White Sands, New Mexico
Happy Earth Day!
One of the very best ways to help our fragile planet is to simply fall in love with it. Exploring earth means developing a relationship to the land, water and air we all depend upon for life. Once you’re in love, doing right by her isn’t a sacrifice at all.
It’s a pleasure.
Here is one of my favorite spots on earth: White Sands, New Mexico. I had only a vague knowledge of this national monument before I took a detour on my way to hike the Grand Canyon. I’m so glad I back-tracked a bit to see it, because as it turns out, it was even more amazing than the Grand Canyon.
I kid you not.
White Sands is a National Monument located in southern New Mexico and consisting of 275 square miles of white gypsum sand dunes. It is the largest gypsum dune field in the world. The sand is pure white and glistening. Visitors can choose several different hikes, including a wheel-chair accessible route. I did them all.

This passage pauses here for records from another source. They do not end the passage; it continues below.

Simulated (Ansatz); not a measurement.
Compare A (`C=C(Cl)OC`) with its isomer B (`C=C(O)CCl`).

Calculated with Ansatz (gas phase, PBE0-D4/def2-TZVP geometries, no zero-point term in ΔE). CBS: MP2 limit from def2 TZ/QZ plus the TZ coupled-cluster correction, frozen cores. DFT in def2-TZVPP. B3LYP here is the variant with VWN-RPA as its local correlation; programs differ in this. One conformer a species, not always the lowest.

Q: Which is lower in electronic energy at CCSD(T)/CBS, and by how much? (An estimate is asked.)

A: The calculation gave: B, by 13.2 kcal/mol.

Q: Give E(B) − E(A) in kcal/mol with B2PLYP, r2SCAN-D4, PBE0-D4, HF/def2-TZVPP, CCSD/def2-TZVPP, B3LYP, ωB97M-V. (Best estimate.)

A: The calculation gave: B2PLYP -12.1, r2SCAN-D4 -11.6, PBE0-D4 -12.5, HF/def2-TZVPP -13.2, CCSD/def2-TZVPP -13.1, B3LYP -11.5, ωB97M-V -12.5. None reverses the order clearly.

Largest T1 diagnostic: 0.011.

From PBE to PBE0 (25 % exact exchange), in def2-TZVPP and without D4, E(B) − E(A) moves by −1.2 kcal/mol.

My favorite was a seven mile loop in the dunes. There wasn’t any plant life on that hike. Because the dunes constantly shift with the wind, the trail is just marked by little flag poles which appear every so often. There were many moments when I couldn’t see the next marker. I was utterly vulnerable and had to keep moving forward, reminding myself that I had signed the ledger indicating my name and the time I began my hike. A park ranger would come looking if I didn’t sign back in safe and sound. Still, my vulnerability, my smallness in this vast pure white desert surrounded by the very distant red rocks of a clay desert, was absolutely thrilling. At the half way point, I slowly twirled in a circle and then looked up in the sky and said out loud, to no one but God,
This is me on planet Earth.
I have never felt so singular on this blue planet bursting with life. Before the moment I gave birth to my first child, standing in the middle of the white gypsum sand dunes all by myself was the most spiritual moment of my life.
On this day, when everyone is talking about green, I am transported back to miles of nothing but sparkling white sand.
Pure.
As all of earth should be.
With not a soul around, my shadow served as my self-portrait. Something to hold and say, I was here, as the wind whisked my footprint away the minute I lifted my foot.